Written by Jack Fallon
If you have a Canadian Controlled Private Corporation, (“CCPC”) you may be taking advantage of the Small Business Deduction when filing your corporate taxes. At time of writing, this deduction applies to $500,000 of corporate income taxes for eligible businesses — meaning you can pay less tax on the first $500,000 of your business income.
If you are taking advantage of this deduction, and the person you want to be the estate trustee (formerly, “executor”) of your estate is also a small business owner who takes advantage of this deduction, you may want to think twice before nominating them to be your estate trustee.
Subsection 125(2) of the Income Tax Act says that, by default, the small business deduction does not apply if you have more than one, “associated” businesses. The definition of “associated” businesses includes companies that are controlled by the same person, which prevents people from nominally creating multiple businesses to use this tax credit more than once.

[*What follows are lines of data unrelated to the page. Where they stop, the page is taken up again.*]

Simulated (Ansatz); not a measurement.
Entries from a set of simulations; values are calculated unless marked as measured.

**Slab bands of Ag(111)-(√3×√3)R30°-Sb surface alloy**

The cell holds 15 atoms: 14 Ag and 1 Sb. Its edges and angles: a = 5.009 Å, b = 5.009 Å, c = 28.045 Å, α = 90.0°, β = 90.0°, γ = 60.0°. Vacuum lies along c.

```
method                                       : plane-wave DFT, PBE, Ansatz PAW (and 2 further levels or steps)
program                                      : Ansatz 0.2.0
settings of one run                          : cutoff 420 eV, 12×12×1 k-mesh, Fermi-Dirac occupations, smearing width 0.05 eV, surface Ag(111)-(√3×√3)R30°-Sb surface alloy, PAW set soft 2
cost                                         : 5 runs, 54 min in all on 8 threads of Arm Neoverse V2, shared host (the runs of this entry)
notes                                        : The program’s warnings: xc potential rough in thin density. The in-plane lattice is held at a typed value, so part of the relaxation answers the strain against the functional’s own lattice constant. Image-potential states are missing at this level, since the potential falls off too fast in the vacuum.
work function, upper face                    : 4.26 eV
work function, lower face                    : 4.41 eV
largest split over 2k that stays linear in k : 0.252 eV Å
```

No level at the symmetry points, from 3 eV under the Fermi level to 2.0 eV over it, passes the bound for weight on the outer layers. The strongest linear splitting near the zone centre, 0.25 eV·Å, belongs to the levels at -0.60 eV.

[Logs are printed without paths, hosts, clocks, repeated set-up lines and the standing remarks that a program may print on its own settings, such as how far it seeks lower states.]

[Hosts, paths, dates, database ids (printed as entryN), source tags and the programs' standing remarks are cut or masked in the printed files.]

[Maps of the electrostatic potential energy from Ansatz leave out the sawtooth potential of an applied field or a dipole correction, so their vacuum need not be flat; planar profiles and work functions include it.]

If you do have “associated” businesses, you can still elect to get the small business deduction if you file correctly, but it would only apply to $500,000 of income split between the businesses.
How does this relate to estate planning? When you die, your estate trustee takes temporary control of all of your assets, including any businesses you might have. If you are a small business owner, and your estate trustee is also a small business owner, suddenly those businesses become “associated” – even if those businesses are completely unrelated. If that happens, the small business deduction that each business would have been eligible for would be split between them — because the same person would be controlling both businesses.
In this scenario, at current tax rates, the extra tax could be in the neighbourhood of $70,000, and your estate trustee would be in the unfortunate position of needing to allocate that loss between their own business, and yours. Since your estate trustee will have a legal obligation to act in your estate’s best interests, they may be duty-bound to sacrifice their own personal benefit for the benefit of your Estate.
Good estate planning for business owners requires careful consideration. This is just one example to illustrate why business-owners — whether you have a professional corporation, a partnership, or private business assets of any kind — would be well advised to consult an estate-planning lawyer when making business succession and other testamentary plans.
Disclaimer: This blog post should not be considered or relied upon as tax advice. We are not tax lawyers or qualified accountants. We aim to share information about the estate-related implications of appointing business owners as executors and trustees.